Wii U hardware discussion and investigation *rename

Status
Not open for further replies.
FWIW Wii U CPU is 3 cores at 1.7 the Wii CPU clock. So 3X1.7=5.1X Wii CPU. Then with more cache maybe you can call it 6X. I got that from a GAF post, but I guess 6X isn't a horrible generational leap, though back in the PS360 day it wasnt a great one either.


Its worth nothing ;)

Seriously though - 'multipliers' have no quantifiable value or meaning in this instance. All that's telling you is the cumulative clock speed is 5.1 times the Wii clock speed. And that somehow the larger caches equate to an additional "0.9x"....something.

Sorry. Pet peeve of mine.
 
Can we at least stop the "but it's OoO and therefore needs code optimized differently" crap.
The bulk of optimizations done on a game usually center around algorithms and more importantly data layout, they benefit every architecture.

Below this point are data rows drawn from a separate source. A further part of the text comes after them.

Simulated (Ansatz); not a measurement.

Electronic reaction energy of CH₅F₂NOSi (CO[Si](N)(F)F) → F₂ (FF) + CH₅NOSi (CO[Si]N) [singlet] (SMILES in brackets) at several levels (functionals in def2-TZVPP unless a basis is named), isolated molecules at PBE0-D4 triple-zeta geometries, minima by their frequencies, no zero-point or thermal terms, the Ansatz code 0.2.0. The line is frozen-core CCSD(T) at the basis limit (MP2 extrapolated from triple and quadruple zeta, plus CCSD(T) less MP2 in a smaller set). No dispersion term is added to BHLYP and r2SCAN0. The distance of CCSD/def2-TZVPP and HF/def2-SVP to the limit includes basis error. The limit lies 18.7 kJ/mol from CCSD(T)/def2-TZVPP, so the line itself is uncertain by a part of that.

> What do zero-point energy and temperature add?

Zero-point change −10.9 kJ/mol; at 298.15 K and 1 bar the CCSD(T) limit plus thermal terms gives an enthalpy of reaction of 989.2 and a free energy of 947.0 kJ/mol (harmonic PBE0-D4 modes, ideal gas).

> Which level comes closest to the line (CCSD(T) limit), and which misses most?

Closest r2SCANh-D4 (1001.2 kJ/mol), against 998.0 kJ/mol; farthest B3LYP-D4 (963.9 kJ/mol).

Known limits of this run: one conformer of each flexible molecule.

In fact it being OoO just means it's less sensitive to instruction scheduling by the compiler.

Unless the WiiU compiler is really bad, and there is some reason to believe it's going to get really good the CPU is what it is.

Yes before anyone mentions it people do still write assembler for small often called functions, usually for vector optimizations, usually the number of lines were talking about are trivial and it's likely they'll do similar optimizations on WiiU.
 
On Wii the ARM CPU ran an OS called IOS which managed system devices for games. The hacker guys got things like USB game loaders working by reworking IOS operation. But the ARM CPU did not run the System Menu. In fact the System Menu is not running when a game is.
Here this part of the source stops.